Anarchy is just about always a dream, and meant to stay that way. Generally speaking, if you’re in a situation where anarchy rules these days, bad shit is happening. Not the utopia of intelligent, compassionate people fulfilling their individual destinies with no governmental control. If that period of history has existed anywhere in any culture in the history of mankind, I’d like to know about it. Johnny Rotten sang, “I want to be anarchy,” but you know he was full of shit – in a good way, of course. But full of shit, nonetheless.

and the only way to stay in touch was a letter in the mail

Yeah. Phones didn’t exist in 1969 or 1977. We used smoke signals and carrier pigeons.

When record shops were on top
and vinyl was all that they stocked


Record shops sure were on top for a very long time, probably up until the mid 1980s or so. But they always stocked much more than vinyl. When I was a kid in the 70s, there were eight-track tapes, and then cassette tapes, which people gravitated towards when portable and car stereos came into being. Vinyl had a nice long run, probably about three or four decades of being the main physical product in the music industry. But time marches on. I’ll never go back to vinyl and don’t miss it. Maybe the art work associated with albums, but that’s it. I’m extremely wary of vinyl enthusiasts who weren’t around when vinyl was the main game in town.
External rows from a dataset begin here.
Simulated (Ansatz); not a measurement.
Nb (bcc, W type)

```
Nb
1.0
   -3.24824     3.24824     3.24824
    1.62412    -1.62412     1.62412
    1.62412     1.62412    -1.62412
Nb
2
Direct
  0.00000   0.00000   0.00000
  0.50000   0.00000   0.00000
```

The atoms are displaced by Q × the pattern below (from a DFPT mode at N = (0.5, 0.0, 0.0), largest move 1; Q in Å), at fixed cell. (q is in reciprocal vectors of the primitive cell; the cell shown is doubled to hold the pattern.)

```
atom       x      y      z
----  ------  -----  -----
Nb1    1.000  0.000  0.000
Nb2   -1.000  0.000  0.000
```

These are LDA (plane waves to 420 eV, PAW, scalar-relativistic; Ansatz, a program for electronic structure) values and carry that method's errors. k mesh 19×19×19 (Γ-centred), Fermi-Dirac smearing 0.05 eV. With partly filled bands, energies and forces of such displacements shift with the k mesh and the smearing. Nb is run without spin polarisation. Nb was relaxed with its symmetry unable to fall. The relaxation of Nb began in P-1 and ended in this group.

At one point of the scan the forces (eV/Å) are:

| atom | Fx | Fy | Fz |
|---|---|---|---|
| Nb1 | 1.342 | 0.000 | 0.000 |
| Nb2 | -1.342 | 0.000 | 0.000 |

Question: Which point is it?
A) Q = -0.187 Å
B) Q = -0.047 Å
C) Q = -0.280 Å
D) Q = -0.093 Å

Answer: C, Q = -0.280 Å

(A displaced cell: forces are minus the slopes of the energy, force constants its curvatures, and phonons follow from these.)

and the super info highway was still drifting out in space

I’m not sure how long the internet has been around, but I gather it goes back in some form back to the 70s. Still, the idea of mild negativity being associated with the creation of the internet is just a bad, misleading concept in my book. It’s much more beneficial than it is negative.

kids were wearing hand me downs

I’m assuming poor kids still do.

and playing games meant kick arounds

I’m sure you’ll still find kids playing football/soccer in the UK of their own free volition. Granted, I get her point about the age of video-game zombies, but let’s give credit to kids who still don’t zone out with an X Box for four hours a night.

and footballers still had long hair and dirt across their face

Every time I watch a soccer match, I’m always seeing a few players on the pitch who look like hippies.

I was born too late to a world that doesn't care
Oh I wish I was a punk rocker with flowers in my hair

You weren’t born too late, Sandi, but in light of this song, I strongly suggest you cover “Drop Kick Me Jesus through the Goal Posts of Life” by Bobby Bare. Country music. Loved by people who think hippies and punks always have been assholes. Gives you a whole new demographic to tap into, and seeing as how pretty you are, an opportunity to float a video to CMT. And you’d be better off feeling Fonzia over Hank Williams songs that are better written and more lasting than much of what went down in the 60s and 70s. Look at the big picture, lassie!